Solved Deleting mass files ending in specific characters

OK.

You've got about 30 songs listed. Of those, only one is OK as of now--the one that begins with 2am.

I assume the OK files not in any particular subdirectory that could be excluded from your renaming and that they are scattered across all directories?

I'd think you are going to have to separate the "OK" titles manually if you intend to use a file renamer program. This is because you DON'T have a consistently wrong pattern. In most cases, you want to shave the left side, but in some cases you don't.

If you can separate the OK files, then you can shave a single character from the left edge. A file incorrectly named 1jones.mp3 would then be jones.mp3 and would be OK. You'd then have to move jones.mp3 elsewhere.

Then shave another character off in a second pass. Now a file that began as 43Jones.mp3 becomes OK. Move it.

Continue shaving a character at a time.

If 95% of your files can be done this way, maybe you take the time to manually separate the other 5% (those like 2AM) so they wouldn't be affected. Or re-obtain them.

Some of those files are mp3. If the tags are good, you could use mp3Tag to force the file name to match the tag.

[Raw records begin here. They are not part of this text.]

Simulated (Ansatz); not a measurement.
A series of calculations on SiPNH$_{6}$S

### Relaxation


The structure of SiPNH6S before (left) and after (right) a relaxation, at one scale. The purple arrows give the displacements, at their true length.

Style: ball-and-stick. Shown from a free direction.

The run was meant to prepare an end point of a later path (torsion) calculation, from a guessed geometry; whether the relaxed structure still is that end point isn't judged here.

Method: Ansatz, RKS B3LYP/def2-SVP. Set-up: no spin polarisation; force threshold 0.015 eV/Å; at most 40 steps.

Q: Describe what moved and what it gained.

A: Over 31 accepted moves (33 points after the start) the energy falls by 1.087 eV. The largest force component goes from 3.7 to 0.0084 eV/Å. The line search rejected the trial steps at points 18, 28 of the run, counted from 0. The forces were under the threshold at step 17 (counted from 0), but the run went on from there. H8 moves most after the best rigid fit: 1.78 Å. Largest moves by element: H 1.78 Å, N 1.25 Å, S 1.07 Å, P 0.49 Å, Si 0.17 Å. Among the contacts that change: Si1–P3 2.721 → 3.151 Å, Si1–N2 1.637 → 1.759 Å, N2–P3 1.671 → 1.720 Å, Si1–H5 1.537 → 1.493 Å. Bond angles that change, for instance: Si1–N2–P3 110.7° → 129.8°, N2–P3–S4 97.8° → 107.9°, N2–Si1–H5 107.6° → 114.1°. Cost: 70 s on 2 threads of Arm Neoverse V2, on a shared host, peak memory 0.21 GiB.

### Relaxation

So, a file named 22jones.mp3 that had an artist tag of Dean Martin and a title tag of In The Misty Moonlight could be renamed to Dean Martin - In The Misty Moonlight.

I don't know if other file types such as m4a could be similarly renamed from tags or if they even have tags.

Someone who is really slick with programming may be able to whip up a custom script or something, but you are handicapped by the fact that SOME of your files are OK now. You don't want the script or a re-naming program to act on them.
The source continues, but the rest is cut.